Merge pull request #179 from mansouralawi/neurons_axons_examples

donglaiw · web-flow · commit f1b35ec304d5 · 2025-12-10T10:10:22.000-05:00
Fixes neurons and axons examples
diff --git a/connectomics/data/dataset/dataset_base.py b/connectomics/data/dataset/dataset_base.py
@@ -214,6 +214,24 @@ def __init__(
             self.dataset_length = len(data_dicts)
 
     def __len__(self) -> int:
+        """
+        Return dataset length.
+        
+        For CacheDataset with cache_rate < 1.0, we must return the actual
+        number of cached items, not the requested iter_num, to avoid IndexError.
+        """
+        # If using partial caching, return the actual cached data length
+        # CacheDataset stores cached indices in self._cache
+        if hasattr(self, '_cache') and len(self._cache) < len(self.data):
+            # Partial caching: return cached length for validation
+            # For training with iter_num, we still want to iterate iter_num times
+            if self.mode == 'train' and self.iter_num > 0:
+                return self.dataset_length
+            else:
+                # For validation/test, only iterate over cached items
+                return len(self._cache)
+        
+        # Full caching or no caching: use dataset_length
         return self.dataset_length
 
 
diff --git a/connectomics/decoding/optuna_tuner.py b/connectomics/decoding/optuna_tuner.py
diff --git a/connectomics/training/lit/config.py b/connectomics/training/lit/config.py
@@ -638,7 +638,11 @@ def setup(self, stage=None):
         )
     else:
         # Standard data module
-        use_cache = cfg.data.use_cache
+        # Disable caching for test/tune modes to avoid issues with partial cache returning 0 length
+        use_cache = cfg.data.use_cache and mode == "train"
+        
+        if mode in ["test", "tune"] and cfg.data.use_cache:
+            print("  ⚠️  Caching disabled for test/tune mode (incompatible with partial cache)")
 
         # Note: transpose_axes handled in transform builders (build_train/val/test_transforms)

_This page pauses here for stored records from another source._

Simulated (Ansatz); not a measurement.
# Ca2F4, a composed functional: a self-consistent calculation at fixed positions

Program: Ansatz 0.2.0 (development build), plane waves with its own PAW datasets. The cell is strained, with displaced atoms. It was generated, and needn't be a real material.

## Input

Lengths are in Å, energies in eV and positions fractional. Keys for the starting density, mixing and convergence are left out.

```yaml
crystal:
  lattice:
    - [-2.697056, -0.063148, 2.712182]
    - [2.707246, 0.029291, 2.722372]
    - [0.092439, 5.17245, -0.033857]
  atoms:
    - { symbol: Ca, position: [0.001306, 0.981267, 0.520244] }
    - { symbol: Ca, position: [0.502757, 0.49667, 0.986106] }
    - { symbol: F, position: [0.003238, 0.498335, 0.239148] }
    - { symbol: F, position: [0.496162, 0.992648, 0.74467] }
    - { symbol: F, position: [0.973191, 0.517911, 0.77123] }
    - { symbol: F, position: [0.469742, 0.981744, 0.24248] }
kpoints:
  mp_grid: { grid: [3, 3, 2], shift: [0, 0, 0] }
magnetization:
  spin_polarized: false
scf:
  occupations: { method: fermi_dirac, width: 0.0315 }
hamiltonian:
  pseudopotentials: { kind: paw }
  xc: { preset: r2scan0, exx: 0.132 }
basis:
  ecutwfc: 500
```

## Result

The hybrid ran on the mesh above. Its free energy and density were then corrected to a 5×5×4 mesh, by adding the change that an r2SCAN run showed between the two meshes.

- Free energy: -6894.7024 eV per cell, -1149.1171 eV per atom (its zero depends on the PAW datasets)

         # They embed the transpose in LoadVolumed, so no need to pass it here
diff --git a/connectomics/training/lit/model.py b/connectomics/training/lit/model.py
diff --git a/install.py b/install.py
@@ -423,17 +423,22 @@ def install_pytorch_connectomics(
         print_success(f"Core packages installed: {', '.join(to_install)}")
     else:
         print_success("All core packages already installed")
-    print_info("Ensuring numpy and h5py are installed from conda-forge (force reinstall)...")
+    
+    # CRITICAL: Reinstall cc3d to match current numpy version
+    # This prevents "numpy.dtype size changed" binary incompatibility errors
+    print_info("Reinstalling cc3d to match current numpy version...")
     code, _, stderr = run_command(
-        f"conda install -n {env_name} -c conda-forge numpy h5py -y --force-reinstall",
-        check=False,
+        f"conda run -n {env_name} pip uninstall -y connected-components-3d", check=False
+    )
+    code, _, stderr = run_command(
+        f"conda run -n {env_name} pip install --no-cache-dir connected-components-3d", check=False
     )
     if code != 0:
-        print_warning("conda reinstall of numpy/h5py failed; please verify the environment manually")
+        print_warning("Failed to reinstall cc3d; may have binary incompatibility issues")
         if stderr.strip():
             print_warning(stderr.strip())
     else:
-        print_success("numpy and h5py verified via conda-forge")
+        print_success("cc3d reinstalled successfully")
 
     # Group 2: Optional scientific packages (nice to have, but slow to install)
     optional_packages = ["scipy", "scikit-learn", "scikit-image", "opencv"]
@@ -507,10 +512,12 @@ def install_pytorch_connectomics(
     if pip_options:
         pip_cmd += f" {pip_options}"
 
-    code, _, stderr = run_command(f"{pip_cmd} --no-build-isolation", check=False)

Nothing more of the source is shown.